A: This question is addressed in the Introduction of the Roman Missal, nos. 274-275:
"(274) A genuflection, made by bending the right knee to the ground, signifies adoration, and therefore it is reserved for the Most Blessed Sacrament, as well as for the Holy Cross from the solemn adoration during the liturgical celebration on Good Friday until the beginning of the Easter Vigil.

"During Mass, three genuflections are made by the priest celebrant: namely, after the showing of the host, after the showing of the chalice, and before Communion. Certain specific features to be observed in a concelebrated Mass are noted in their proper place (cf. above, nos. 210-251).
"If, however, the tabernacle with the Most Blessed Sacrament is present in the sanctuary, the priest, the deacon, and the other ministers genuflect when they approach the altar and when they depart from it, but not during the celebration of Mass itself.

"Otherwise all who pass before the Most Blessed Sacrament genuflect, unless they are moving in procession.

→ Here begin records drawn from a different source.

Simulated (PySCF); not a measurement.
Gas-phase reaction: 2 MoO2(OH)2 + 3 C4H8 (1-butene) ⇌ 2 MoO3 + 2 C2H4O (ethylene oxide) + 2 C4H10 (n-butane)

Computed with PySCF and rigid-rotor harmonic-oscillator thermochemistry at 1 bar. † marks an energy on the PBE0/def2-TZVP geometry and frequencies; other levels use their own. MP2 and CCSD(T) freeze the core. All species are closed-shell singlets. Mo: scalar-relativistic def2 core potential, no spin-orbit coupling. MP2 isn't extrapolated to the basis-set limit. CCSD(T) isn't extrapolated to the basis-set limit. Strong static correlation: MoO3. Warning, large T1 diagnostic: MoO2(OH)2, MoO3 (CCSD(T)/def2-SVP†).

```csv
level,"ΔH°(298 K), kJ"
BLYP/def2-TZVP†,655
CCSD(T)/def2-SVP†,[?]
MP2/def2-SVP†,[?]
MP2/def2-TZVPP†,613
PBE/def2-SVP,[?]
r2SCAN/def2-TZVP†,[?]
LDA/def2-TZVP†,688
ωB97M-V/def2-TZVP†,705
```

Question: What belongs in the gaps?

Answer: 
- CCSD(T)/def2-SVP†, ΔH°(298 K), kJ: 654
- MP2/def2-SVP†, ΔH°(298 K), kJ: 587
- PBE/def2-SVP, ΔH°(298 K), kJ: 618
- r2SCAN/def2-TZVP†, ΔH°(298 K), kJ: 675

"Ministers carrying the processional cross or candles bow their heads instead of genuflecting.
"(275) A bow signifies reverence and honor shown to the persons themselves or to the signs that represent them. There are two kinds of bows: a bow of the head and a bow of the body.

"a. A bow of the head is made when the three Divine Persons are named together and at the names of Jesus, of the Blessed Virgin Mary, and of the Saint in whose honor Mass is being celebrated.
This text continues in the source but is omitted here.